A Systematic Design Space Exploration of MPSoC Based on Synchronous Data Flow Specification

The design space exploration (DSE) problem addressed in this paper is to find out Multi-Processor System-on-Chip architectures for a given multi-task signal processing application aiming to minimize the system cost while satisfying the real-time constraints. It involves the following three sub-problems: selecting processing elements, mapping an application to the processing elements, and determining the communication architecture. The proposed approach consists of two inner design loops: one is a cosynthesis loop that determines the selection of PEs and the mapping of a given application to the PEs, and the other is a communication architecture synthesis loop to find the hierarchical shared bus architecture. We specify an application with a synchronous data flow (SDF) model of computation that has well-matched semantics with the algorithmic function flow in DSP applications. To solve the problem, we need to compare the estimated performance of design points and choose the best ones. The common method of simulation-based performance estimation is too time-consuming to explore the wide design space. Thanks to the analytical properties of the SDF model, the performance estimation can be done without HW/SW cosimulation in both loops. A global feedback from the communication architecture synthesis step to the cosynthesis step forms the proposed DSE framework. We use a real-life application, 4-channel Digital Video Recorder (DVR) that is a multi-task example, as well as randomly generated graphs to show the viability of the proposed approach.
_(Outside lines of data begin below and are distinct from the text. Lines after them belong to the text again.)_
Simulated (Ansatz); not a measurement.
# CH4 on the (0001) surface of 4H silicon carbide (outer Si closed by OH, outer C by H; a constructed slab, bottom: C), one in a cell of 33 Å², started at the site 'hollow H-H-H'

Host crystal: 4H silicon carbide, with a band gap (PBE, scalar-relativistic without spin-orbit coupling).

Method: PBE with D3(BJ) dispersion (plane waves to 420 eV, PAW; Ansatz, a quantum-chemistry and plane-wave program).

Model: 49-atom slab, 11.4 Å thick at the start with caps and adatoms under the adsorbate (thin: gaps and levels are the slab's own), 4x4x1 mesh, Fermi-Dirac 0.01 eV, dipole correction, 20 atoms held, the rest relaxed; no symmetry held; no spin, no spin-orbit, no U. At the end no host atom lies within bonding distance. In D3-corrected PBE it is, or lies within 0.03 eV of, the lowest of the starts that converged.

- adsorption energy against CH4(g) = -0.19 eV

Schedule-aware performance estimation of communication architecture for efficient design space exploration

In this paper, we are concerned about performance estimation of bus-based communication architectures assuming that task partitioning and scheduling on processing elements are already determined. Since communication overhead is dynamic and unpredictable due to bus contention, a simulation-based approach seems inevitable for accurate performance estimation. However, it is too time-consuming to be used for exploring the wide design space of bus architectures. We propose a static performance-estimation technique based on a queueing analysis assuming that the memory traces and the task schedule information are given. We use this static estimation technique as the first step in our design space exploration framework to prune the design space drastically before applying a simulation-based approach to the reduced design space. Experimental results show that the proposed technique is several orders of magnitude faster than a trace-driven simulation while keeping the estimation error within 10% consistently in various communication architecture configurations.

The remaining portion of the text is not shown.